October 4, 11 and 13, 2008
I was looking forward to the 2008 fall draw down of Lake Hopatcong. Since it
would be the fifth year drop of 60 inches of the Lake’s elevation it would begin
in September rather than late in the fall. Well it didn't rain much this summer
and the Lake level was lower than expected. Except for the runoff from Hurricane
Hannah’s rain in early September, the anticipated strong flows into the
Musconetcong River never materialized.
Regardless, I had three warm weather paddles scheduled for the Club and I wasn't
going to cancel. I confess I did switch the September 28th trip over to the
South Branch of the Raritan but I rescheduled when things looked a little better
the next week, October 4th. On a cool day with some early showers 15 of us
paddled from Hampton to Bloomsbury at a decent level (2.01 at the Bloomsbury
gauge). Ten boats, including 5 tandem canoes and a fancy sit-on-top made the
trip.
The Plan was to cover two upriver sections on Columbus Day weekend. All my
notes, the Watershed Association’s map and Ed Gertler’s reference book agreed
that there wasn't enough water to proceed but (and I know I overuse this word)

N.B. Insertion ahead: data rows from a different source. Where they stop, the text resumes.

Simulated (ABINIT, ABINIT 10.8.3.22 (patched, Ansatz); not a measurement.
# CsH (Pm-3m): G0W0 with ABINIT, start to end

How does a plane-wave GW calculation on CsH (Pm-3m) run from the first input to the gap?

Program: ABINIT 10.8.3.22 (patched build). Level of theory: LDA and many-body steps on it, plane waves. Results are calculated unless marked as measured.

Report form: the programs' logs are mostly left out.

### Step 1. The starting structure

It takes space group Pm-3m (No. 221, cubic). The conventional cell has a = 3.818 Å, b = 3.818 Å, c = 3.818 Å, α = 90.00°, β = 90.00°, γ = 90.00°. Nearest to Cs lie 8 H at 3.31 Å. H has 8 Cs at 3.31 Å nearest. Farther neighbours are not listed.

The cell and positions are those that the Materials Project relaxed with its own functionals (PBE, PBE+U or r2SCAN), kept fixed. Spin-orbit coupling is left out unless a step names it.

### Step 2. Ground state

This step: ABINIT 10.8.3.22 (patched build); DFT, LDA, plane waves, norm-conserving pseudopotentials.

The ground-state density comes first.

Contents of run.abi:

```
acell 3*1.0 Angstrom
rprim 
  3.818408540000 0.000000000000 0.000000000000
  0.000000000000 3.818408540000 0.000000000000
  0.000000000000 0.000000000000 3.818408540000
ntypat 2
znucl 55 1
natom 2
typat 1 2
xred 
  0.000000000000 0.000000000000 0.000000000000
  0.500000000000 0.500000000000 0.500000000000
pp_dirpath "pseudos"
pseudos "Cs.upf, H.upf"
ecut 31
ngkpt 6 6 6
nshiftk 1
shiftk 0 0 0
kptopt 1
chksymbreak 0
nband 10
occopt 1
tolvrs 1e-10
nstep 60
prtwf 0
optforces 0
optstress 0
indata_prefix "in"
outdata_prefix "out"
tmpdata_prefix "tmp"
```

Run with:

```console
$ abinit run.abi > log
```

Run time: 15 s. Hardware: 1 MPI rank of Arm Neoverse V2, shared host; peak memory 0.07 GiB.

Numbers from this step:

regardless, I gave Penwell to Hampton a try on October 11th with the Bloomsbury
gauge showing 1.68 or 146cfs. There were some cancellations perhaps because the
word got out but 4 of us in 2 kayaks and 2 canoes had a very nice day. The flow
was really too low but we made the best of it on a warm sunny day and it turned
out to be like a graduate seminar in river reading and boat handling.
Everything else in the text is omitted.